The company is storming across Europe and expanding product lines

Financial trends and news by Faith Merino
November 16, 2011 | Comments
Short URL: http://vator.tv/n/219c

Subscription billing platform Zuora announced Wednesday that it has raised $36 million in a Series D round of funding led by Index Ventures, with help from Greylock Partners, Workday co-CEO Dave Duffield, and existing investors Benchmark Capital, Redpoint Ventures, Shasta Ventures, Tenaya Capital, and Marc Benioff.  The new round brings Zuora’s total raised to $82.5 million.

Founded in 2007, Zuora offers a cloud-based subscription billing service for businesses, providing pricing flexibility for different customer groups, scalability, and key metrics.  All of these features are designed to help any company develop a subscription business, a la Netflix or Pandora.  And Zuora claims that many of its customers are up and running within 90 days and seeing 200% ROI within weeks.

The company is poised on the brink of what it sees as an inevitable shift away from the “buy once” economy toward a services-based subscription economy.

"The product-focused, industrial economy and the systems that support it are part of the past,” said Zuora co-founder and CEO Tien Tzuo, in a statement.  “It's time for a new system for the Subscription Economy.  More and more, companies are turning to Zuora to drive their future.”

Plenty of businesses are heeding the call.  Zuora’s impressive clientele includes Box, Branchout, DocuSign, Yammer, Ning, Ooyala, Salesforce.com’s Radian6 division, Ustream, and more.  Zuora has also forced partnerships with PayPal, Microsoft, Netsuite, Workday, Salesforce.com, and VMware.

Among the company’s healthy list of accomplishments include 100% growth in annual bookings since the company’s inception, as well as 10 deals over $1 million in the last 18 months.  Additionally, it has doubled the company’s size to nearly 200 employees this year.

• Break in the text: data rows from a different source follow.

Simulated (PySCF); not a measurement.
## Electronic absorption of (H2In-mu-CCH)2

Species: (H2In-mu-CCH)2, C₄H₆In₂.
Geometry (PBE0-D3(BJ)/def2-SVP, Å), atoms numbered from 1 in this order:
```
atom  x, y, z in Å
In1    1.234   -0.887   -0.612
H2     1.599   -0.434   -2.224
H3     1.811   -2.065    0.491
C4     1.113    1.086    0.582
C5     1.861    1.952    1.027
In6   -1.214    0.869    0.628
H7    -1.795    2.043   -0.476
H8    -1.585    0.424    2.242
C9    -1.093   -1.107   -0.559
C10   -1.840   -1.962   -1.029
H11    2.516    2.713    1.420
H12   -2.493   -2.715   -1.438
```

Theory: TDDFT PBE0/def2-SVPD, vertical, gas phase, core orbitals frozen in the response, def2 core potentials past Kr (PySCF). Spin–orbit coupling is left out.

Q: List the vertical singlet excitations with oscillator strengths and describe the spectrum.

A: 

Zuora was not immediately available to comment, so no word on what kind of revenue the company is seeing these days, but when we covered the company’s last round of funding in November 2010, Zuora claimed to have grown 400% in 2009 and was on track to do the same in 2010.  Additionally, the company has been cash-flow positive since Q1 2010. 

The new funds from this round will be used to power international expansion and product line development.  Zuora announced today that it's rapidly expanding across the Netherlands, Germany, France and Ireland, and that it has already signed $2.7 billion in contracted subscription revenue with customers in the EMEA region.